Karen Read case drama builds
The complex saga surrounding the Karen Read murder case entered unchartered waters when the defense argued communications from the U.S. Attorney’s office regarding the case be brought out into the light and the DA demanded a set of notes from a Boston scribe.
There was no representative from the U.S. Attorney’s office in court yesterday before Norfolk Superior Court Judge Beverly Cannone, but federal prosecutors in an earlier letter did not oppose a defense motion to release a number of communications related to the case. The release of the documents was opposed by the Norfolk DA’s office.

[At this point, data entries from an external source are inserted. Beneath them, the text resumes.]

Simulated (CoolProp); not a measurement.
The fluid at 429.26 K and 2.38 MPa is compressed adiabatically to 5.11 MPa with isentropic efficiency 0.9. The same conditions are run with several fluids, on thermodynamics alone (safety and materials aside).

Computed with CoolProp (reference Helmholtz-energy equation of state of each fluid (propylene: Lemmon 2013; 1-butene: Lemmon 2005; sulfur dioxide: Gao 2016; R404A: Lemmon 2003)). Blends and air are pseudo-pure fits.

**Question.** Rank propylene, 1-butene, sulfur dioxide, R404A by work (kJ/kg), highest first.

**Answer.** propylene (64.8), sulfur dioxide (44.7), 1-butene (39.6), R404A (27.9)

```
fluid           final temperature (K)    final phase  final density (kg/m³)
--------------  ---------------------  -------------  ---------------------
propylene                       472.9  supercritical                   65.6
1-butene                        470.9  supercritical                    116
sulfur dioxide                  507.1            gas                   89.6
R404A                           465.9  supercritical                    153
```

The second motion was the prosecution’s motion to compel all recordings and notes from a Boston Magazine reporter for a story on Karen Read.
Cannone took the arguments under advisement but did not make any rulings during the hearing.
Read, of Mansfield, is a financial analyst and former adjunct professor in business at Bentley University. She is charged with the murder of Boston Police Officer John O’Keefe — her boyfriend of two years at the time — by allegedly striking him with her SUV outside a Canton home in late January 2022.
First argued a motion filed by Norfolk prosecutors to keep eight letters indicating an investigation into the Norfolk District Attorney’s office under seal. Judge Cannone took a few minute break in the proceedings to review the letters and decide what parts of them Read defense attorney David Yannetti could reference when arguing why they should be kept public.
“The commonwealth wants to keep those letters hidden because the letters contain content that will embarrass District Attorney (Michael) Morrissey and his office,” Yannetti said.
A letter to Cannone dated Jan. 12 authored by Assistant U.S. Attorney Adam Deitch for Acting U.S. Attorney Joshua Levy states, “We appreciate the opportunity to be heard on this issue. Having reviewed all of the materials referenced above, the Department of Justice and the U.S. Attorney’s Office for the District of Massachusetts do not object to public disclosure of the correspondence at issue in the pending motion.”
Yannetti, who appeared via Zoom with Read in the hybrid in-person and online hearing, also said that the U.S. Attorney’s office disclosed in a conference call Wednesday “that not only is there an investigation in this case but that it is ongoing.”
He said toward the close of the hour-long hearing that additional information on the investigation is promised to be revealed within weeks and he needs that full information to effectively argue for sanctions against Morrissey at the next hearing on Feb. 15, during which he will also argue a motion to dismiss the case.
“The genie can not be put back into the bottle,” Yannetti said. “Those letters are something we will use as evidence for motions.”
Lead prosecutor Adam Lally declined to rebut Yannetti’s arguments.
Next up was the motion to compel Boston Magazine reporter Gretchen Voss’ notes and recordings from her interviews with defendant Karen Read for her piece last year, “The Karen Read Case in Canton: The Killing That Tore a Town Apart.”
Attorney Robert Bertsche was on hand for Metro Corp, the company that owns Boston Magazine, to argue that while the publication has no qualms about providing audio of the two on-the-record interviews with Read, the third interview was another matter.
That third interview, he said in his argument and in filed opposition documents, was conducted at Read’s home and was completely off-the-record, with none of that material making its way into the magazine’s lengthy piece.
He called the motion a “fishing expedition,” adding, “Their argument for more is that the article is such a goldmine that there must be more.”
He added that making a reporter hand over source notes like that would have a chilling effect on journalists doing their job. He also said that Voss’ safety is also at stake because she has experienced harassment and threats to her and her family the likes of which she had never experienced in her 25 years working in news and that handing over her notes could make it worse.
Prosecutor Lally said that while such a “chilling effect” has been argued in the federal cases Bertsche cited in his arguments, Massachusetts has no such reporter privilege protections.